Riz has said that the two of you were in Pakistan in the months leading up to the shoot and didn’t know exactly what this was going to be – what clicked into place to figure out what this was?
What was funny was, when we were doing this, I had some footage that I shot while I was out in Pakistan with him and Riz was like, “Yeah, that footage was really good. I got the song coming out called ‘Mogambo,’ along with the ‘Venom’ release. You want to put it out?” I was like, “Nah. I don’t know if the footage is good enough.” But he goes, “No, just do it,” and he even was like, “You’ve got this one scene, got me doing this, doing that.” [And still] I was like, “I don’t know, but let me try.” That’s what I’ve loved about him is he’s always been so empowering and I hoped that I could be the same for him. That’s what it was. The whole [movie] for me was a test to see if I could work with my brothers. Honoring that friendship and that relationship is really the most important thing to me. Every film endeavor that I try to do is just making sure that there is that amount of respect, but also that drive of us pushing and empowering each other to do better, that’s what clicked for me was to see that that’s what we were doing for each other.

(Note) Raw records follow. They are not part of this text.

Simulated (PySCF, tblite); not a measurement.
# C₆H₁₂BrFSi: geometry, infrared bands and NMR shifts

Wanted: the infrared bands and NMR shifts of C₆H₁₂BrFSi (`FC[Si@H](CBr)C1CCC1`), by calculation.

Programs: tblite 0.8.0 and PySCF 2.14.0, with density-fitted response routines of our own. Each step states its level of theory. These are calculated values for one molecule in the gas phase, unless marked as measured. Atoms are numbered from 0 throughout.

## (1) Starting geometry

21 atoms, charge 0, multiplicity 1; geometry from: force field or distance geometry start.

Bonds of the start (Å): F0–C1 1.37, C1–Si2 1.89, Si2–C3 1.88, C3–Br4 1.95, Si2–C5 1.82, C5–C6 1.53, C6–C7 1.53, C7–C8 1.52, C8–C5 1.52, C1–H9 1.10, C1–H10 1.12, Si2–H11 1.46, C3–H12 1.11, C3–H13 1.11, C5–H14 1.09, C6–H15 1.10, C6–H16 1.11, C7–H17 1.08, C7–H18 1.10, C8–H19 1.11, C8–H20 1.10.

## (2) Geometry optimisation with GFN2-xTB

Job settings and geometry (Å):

Coming from different parts of the diaspora being across the pond from one another, I had to wonder were the commonalities regarding the Pakistani experience something that could help you figure out a through line?
I remember when I was in London, we were switching and trying to figure out what the hell we would do with each other. He invited me over for dinner and I met his parents and I was like, “I get it. I know this world.” It was really easy to then step in. The one thing is that in America the South Asian diaspora is a bit more affluent whereas in Britain, they’ve been there for a few generations, so there’s this working class that came during the Commonwealth era. Now I can see that the Atlantic Ocean just separates people [because] there is this large body of water that makes the migration across a more concerted effort, there’s a lack of a connection that we would have with the motherland whereas [in Britain], they’re deeply connected — the word “assimilation” is a cuss word there because there was this massive red-lining.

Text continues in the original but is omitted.